The only point I’ll make is that Zander conducted the 9th in Cape Town at that 60 minute one, I thought it was a terrible, terrible performance, that it rushed and it didn’t actually capture even though it was faster, somehow it didn’t capture the intensity which the great conductors like Abbado are able to capture. But that’s a very personal view. But there is a debate about how long they should be. And it’s extraordinary. It is true. There are many contemporary conductors that do do it quicker. The older ones, Klemperer and Furtwangler were longer. But you know, really, I suppose it’s how you feel about it. I haven’t got time to go through all the movements. I’ll just say this about the second movement. After this intense, unbelievably intense kind of heroic mighty protestation against the world in the first movement, in which the struggle against darkness has not been resolved. All of a sudden in D Minor, the second movement begins with a joyful dance. And in fact it does appear that what he’s trying and there’s a lot of influence almost of folk music and it’s almost as if Beethoven is capturing the joy of people. The idea that unlike the joyless world of the first movement, it is possible to actually find joy and happiness in the world. The third movement is a somewhat different, it contrasts to the second, there’s no activity in the way there is in the second movement. But for those people who say that Beethoven couldn’t write beautiful, beautiful melodies and in a sense a beautiful glimpse of a thoughtful, introspective, beautiful world, well, this movement basically just is a total answer to all of that. And you’ll see that the violins sing the main theme. It’s a very soulful theme and then that moves through the orchestra.

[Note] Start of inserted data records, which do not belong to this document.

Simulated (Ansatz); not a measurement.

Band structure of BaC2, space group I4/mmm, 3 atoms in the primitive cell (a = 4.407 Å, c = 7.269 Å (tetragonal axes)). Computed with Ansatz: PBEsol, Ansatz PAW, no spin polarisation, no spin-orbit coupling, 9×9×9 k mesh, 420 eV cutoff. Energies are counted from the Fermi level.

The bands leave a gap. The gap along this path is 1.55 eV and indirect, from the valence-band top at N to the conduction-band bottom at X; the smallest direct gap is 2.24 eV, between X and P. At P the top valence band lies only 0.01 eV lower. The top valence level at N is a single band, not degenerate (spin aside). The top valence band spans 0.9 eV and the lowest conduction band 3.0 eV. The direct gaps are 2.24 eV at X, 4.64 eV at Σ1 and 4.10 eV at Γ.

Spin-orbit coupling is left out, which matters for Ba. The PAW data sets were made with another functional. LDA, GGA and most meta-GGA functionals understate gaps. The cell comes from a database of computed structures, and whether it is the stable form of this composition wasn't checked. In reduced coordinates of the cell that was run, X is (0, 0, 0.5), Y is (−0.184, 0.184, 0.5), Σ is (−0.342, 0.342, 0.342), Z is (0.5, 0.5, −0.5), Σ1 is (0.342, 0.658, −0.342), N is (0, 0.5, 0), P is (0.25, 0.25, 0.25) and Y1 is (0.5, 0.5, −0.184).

Let’s listen to the first three, four or five minutes of this utterly remarkable beautiful movement before we get to the finale with the choir. Oh, just one thought, sorry, this is Dudamel by the way, who many of you are going to be seeing because he’s now become the musical director of the New York Philharmonic. Okay, Judy. Absolutely extraordinarily beautiful third movement comes after that first and the kind of exuberance of the second. And Beethoven is managed before he gets to the choral piece, to that contemplative music of a remarkable reflective quality in which the world goes quiet but thoughtful. And I assume by the way that many of you will be, those of you who are lucky enough to live in New York, no doubt be making an acquaintance with Dudamel when he takes over, should be quite an exciting prospect taking over the New York Philharmonic. Last time I lectured in some length about the choral part. I’m not going to do that now 'cause firstly I’m running out of time. But secondly I just wanted to focus on the last few minutes. 'Cause when you get past the “Ode to Joy” part, what is extraordinary as we come to the end, this affirmation of life, this affirmation of brotherhood and sisterhood, what Beethoven does is incredible 'cause he hasn’t done many of them. But here he actually constructs a double fugue, a double fugue in which what I think he’s trying to say musically is that the intertwining of the friendship of people and the joy of general human happiness are inextricably linked. And so what we hear are choral multitudes by undulating sort of figures on the strings by the brass and the trombones and the trumpets and the shouts of joy and joy. And the climax is reached in a way in which we have finally got there. We started off in darkness in 17 measures of uncertain music. And we now come to a double fugue.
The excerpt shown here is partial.